By Carey Gillam
KANSAS CITY, Mo., April 7 (Reuters) - Moves by the United States to provide more cash instead of commodities to fight a growing world food crisis are welcomed, but more is needed, a U.N. World Food Program (WFP) official said on Tuesday.
"Just because food prices have come down doesn’t mean the crisis is over," said Allan Jury, WFP director of U.S. relations.
The United States provides a little more than half of the world’s food aid, with an operating budget for food aid for fiscal 2008 of about $2.5 billion.
This year, WFP is projecting its needs will total nearly $6 billion, compared with about $5.7 billion in 2008.
The United States comes under frequent criticism because it is the only major donor that provides most of its food aid in the form of commodities rather than cash, a policy that benefits U.S. farmers. The food aid can be more beneficial if it is purchased locally or regionally in the area of the need, rather than in the United States and then shipped overseas, critics charge.
U.S. officials have acknowledged the criticism and have been working to make changes.
A new four-year, $60-million pilot program for just such local and regional purchases is getting under way with funding from the 2008 Farm Bill. And the U.S. Agency for International Development (USAID) is spending about $145 million for local procurement projects to bring aid to people in Somalia, Ethiopia, Nepal and elsewhere, said Dirk Dijkerman, an assistant administrator with USAID.
The moves are "a start in the right direction," but more is needed, Jury said.
"Most of the donors give us cash. The U.S. is one of the last that gives us any kind of commodities. We would very much welcome if the U.S. was able to join the flexibility of other donors," he said.
Consistent funding is needed as well, Jury said. For the last several years, U.S. aid has relied greatly on emergency supplemental funding appropriations that make it difficult for programs to make effective and efficient food aid delivery plans, he said.
The ranks of the hungry grew by 115 million people over 2007-2008, bringing the total who need food assistance globally to 963 million at the end of 2008, according to the United Nations Food and Agricultural Organization (FAO).

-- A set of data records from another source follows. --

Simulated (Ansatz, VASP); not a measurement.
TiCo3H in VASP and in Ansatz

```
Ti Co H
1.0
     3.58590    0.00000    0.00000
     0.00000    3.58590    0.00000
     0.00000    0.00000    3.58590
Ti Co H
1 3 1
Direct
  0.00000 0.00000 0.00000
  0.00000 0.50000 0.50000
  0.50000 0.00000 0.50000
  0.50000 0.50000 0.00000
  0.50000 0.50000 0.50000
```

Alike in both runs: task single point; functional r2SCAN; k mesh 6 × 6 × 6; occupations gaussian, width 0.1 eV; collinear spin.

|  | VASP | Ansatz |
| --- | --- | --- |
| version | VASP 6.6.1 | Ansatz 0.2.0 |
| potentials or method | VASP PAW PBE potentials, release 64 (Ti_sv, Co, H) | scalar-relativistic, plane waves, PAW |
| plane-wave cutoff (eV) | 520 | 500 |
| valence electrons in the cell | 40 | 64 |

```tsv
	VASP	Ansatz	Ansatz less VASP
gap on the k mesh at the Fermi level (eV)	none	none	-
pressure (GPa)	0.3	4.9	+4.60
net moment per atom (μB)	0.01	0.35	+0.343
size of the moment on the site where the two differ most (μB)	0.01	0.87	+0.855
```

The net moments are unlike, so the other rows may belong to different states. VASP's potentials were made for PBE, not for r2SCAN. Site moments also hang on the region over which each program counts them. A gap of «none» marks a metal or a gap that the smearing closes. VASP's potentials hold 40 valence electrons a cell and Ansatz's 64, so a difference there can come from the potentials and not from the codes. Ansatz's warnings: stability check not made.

Food prices have come down from last year, but the food crisis is continuing amid this year’s global economic downturn, and donations are expected to be down, Jury said. . "The world made an extraordinary effort last year. Many food operations for WFP nearly doubled the donations to us to about $5 billion. Making sure that continues in 2009 when the need is just as high is a big challenge," said Jury. "Now, broader economic and financial crises capture a lot of attention but frankly the vulnerability of hungry people is just as great this year." (Reporting by Carey Gillam; editing by Jim Marshall)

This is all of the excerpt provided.